Its been almost a year since Warner Brothers released Batman and Robin and the nasty outlash from fans, many adamant that Tim Burton and Michael Keaton return and save the franchise. While I could discuss the pros and cons of the above, Instead Lets look at the people who "killed" the Batman movie franchise.

A lot of people share the blame for the poor performance of Batman and Robin. There are a lot of reasons why the movie failed, poor acting, an overall childish script and too much attention to visual effects. I have narrowed the list of suspects down to three people: Warner Brothers, Director Joel Schumacher and screenplay writer Akiva Goldsman.

First lets look at Warner Brothers. Warner owns DC so they can make all the Batman movies they want. Warner wanted to make a Batman movie since 1979. The problem was they couldn't find the right person to direct the movie and were worried that people wouldn't go for a superhero with no special powers. 20 years later, they found Tim Burton and three movies later Warner had a very big franchise in their hands. Warner knew they could make a lot of money from box office receipts, merchandise and video sales. For all they cared, the movie's script didn't have to be perfect. Just make a Batman movie and people will come; They'll touch anything with Batman's name on it. They didn't care about treating the character with respect, they didn't care about the legions of Batman fans who wanted to see their character shine. The only thing they cared about was making money off of a legendary hero. If they did care about the character, they wouldn't have allowed the release of Batman and Robin as we saw it, they wouldn't be thinking of making a Batman musical. In fact they don't respect any superhero licenses, why did Kevin Smith's "Superman Lives" script get thrown out. Smith, a big fan of comics, wrote a script which was very true to the comic version of Superman, but it still gets thrown out. Why? one word. Money. And now thanks to constant delays and politics amongst the creators, Superman fans are left feeling the same as Batman fans are now.

Second, Joel Schumacher. Schumacher has said that he considers Batman to be the "Bright Knight" a person who "you can invite for dinner" Instead of following the source material, he goes for the campy version. Despite the bad reviews and the hordes of fans who want his head on a platter, he remains unrepentant claiming that he is proud of what he did. Schumacher also added that he listened to parents who wanted a "Kid friendly" Batman which wasn't dark, kids could enjoy and feels that he did just that. By thinking like this, Schumacher misses the point: Batman isn't a children's hero, he is a literary legend who has fans all over the world and all ages. By making a movie for kids, they are ignoring their target audience. Batman readers range from 15 and over and the comics themselves are often filled with situations that only older people will understand. Second, lightening up Batman doesn't mean making him campy. Lightening up and camping up are two different things. Batman with a lighter tone means reducing the violence, cutting down on the psychology and focusing more on Batman's other traits such as his private life, his detective skills etc.. Perhaps Joel should sit down with Bruce Timm and Paul Dini of the animated series; these two gentlemen along with numerous other creators on the show have given a very accurate portrayal of Batman for fans of all ages. In Joel's defence, one can say that Batman is open to anyone's interpretation. This is true just as long as his roots and origins are honoured. If Batman/Bruce Wayne isn't dark, why does he bother calling himself Batman? because it sounds right? no Bruce became Batman because the bat is a symbol of terror. That's what Bob Kane wrote in the very first origin and that stands 59 years later.

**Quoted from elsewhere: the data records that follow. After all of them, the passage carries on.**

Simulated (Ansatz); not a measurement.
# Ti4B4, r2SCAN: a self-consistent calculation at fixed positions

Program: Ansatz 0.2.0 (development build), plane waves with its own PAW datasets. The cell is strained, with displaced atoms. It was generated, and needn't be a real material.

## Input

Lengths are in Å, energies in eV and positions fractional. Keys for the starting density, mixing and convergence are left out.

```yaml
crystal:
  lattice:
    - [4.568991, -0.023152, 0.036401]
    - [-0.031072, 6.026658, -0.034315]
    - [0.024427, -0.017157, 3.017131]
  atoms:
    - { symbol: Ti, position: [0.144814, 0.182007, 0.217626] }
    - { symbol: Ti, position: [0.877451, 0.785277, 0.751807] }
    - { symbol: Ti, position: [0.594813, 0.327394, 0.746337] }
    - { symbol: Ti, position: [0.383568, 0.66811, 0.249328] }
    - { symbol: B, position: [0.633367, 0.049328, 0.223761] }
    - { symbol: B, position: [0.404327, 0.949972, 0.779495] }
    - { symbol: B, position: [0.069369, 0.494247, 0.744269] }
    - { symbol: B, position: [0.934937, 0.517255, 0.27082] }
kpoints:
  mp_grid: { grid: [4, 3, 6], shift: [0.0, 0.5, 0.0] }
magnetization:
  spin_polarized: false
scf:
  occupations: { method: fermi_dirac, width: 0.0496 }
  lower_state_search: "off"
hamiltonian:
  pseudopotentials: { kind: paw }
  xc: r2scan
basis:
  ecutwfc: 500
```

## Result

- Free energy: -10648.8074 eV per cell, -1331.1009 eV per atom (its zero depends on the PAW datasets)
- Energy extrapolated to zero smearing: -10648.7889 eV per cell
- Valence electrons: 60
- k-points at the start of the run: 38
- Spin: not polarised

Finally Akiva Goldsman. Goldsmans script seemed more like a script for the Power Rangers show: a lot of unrealistic situations covered up by mass destruction and hi-tech vehicles. The only redeeming part of his script is the interactions between Bruce Wayne and Alfred. otherwise the characters were flat, the dialogue was childish and there were too many oddball situations. Akiva didn't do any research on the characters and it clearly shows (This is the man who turned Bane from a 180 IQ powerhouse Batbreaker into a brainless thug.) Goldsman also wrote "Lost in Space" and even that script was flawed. Goldsman once said that he wasn't too good at writing camp. Perhaps he should rephrase that and say he isn't good at writing any form of screenplay.

How should these guilty parties be punished? First things first, Joel and Akiva should stay away from all Batman projects. Batman editor Scott Peterson once said that they only pick the best artists and writers to work on the comic stories and the same should apply to the movies. If the comics weren't written by the best writers and drawn by the best artists, would the character have survived all these years. As for Warner, they should start taking Batman a lot seriously, they should look at the other Successful franchises like James Bond and Star Trek. These movies have all had one or two bad ones but overall they are all well written. A great Batman movie can be made without using new vehicles, special effects, special bat-suits and other bells and whistles. The franchise can be brought back, only if the studio and the creators treat it seriously.